Back in January 2010, Hugo Chávez announced that his administration wanted to promote non-oil exports.
As is customary, he didn’t have a plan, but he had a catchy name for it anyway – in this case, a toll-free number, 0800-EXPORTA, to assist potential exporters.
Since 2000, non-oil exports have dropped by a third.
In the first quarter of 2012, Venezuela’s non-oil sector exported a paltry $1.05 billion. If we multiply this figure by 4, we would be exporting roughly $4.2 billion, or about as much as the exports of Nicaragua or Aruba.
That’s what our non-oil sector is like – Nicaragua or Aruba.
One of the least explored angles of why this is so bad for our economy is related to shipping costs. In countries where the flow of exports and imports is roughly the same, ships dropping stuff off can load goods for export. That way, shipping becomes less expensive, because the ship is not leaving La Guaira empty-handed.
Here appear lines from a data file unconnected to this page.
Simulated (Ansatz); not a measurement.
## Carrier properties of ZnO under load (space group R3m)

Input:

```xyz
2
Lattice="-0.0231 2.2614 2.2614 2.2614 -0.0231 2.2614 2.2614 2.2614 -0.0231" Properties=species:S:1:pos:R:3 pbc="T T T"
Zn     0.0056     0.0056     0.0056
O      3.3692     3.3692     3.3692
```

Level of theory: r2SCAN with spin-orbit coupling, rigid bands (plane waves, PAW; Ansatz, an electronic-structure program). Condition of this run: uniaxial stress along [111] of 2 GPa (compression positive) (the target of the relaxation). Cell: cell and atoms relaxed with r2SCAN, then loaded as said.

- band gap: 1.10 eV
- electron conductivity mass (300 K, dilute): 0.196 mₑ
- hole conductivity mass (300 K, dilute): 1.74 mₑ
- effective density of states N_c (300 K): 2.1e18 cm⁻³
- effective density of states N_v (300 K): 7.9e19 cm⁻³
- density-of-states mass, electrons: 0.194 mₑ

But in our case, ships come in full and they leave empty.
Perhaps the problem is that the person in charge of the Exports hotline is Rafael Ramírez, who also functions as President of PDVSA, Oil Minister, Vice-President for Territorial Development, coordinator of Housing Policy, and Vice-President of the government’s party, the PSUV.
Think he might be feeling a bit over-extended?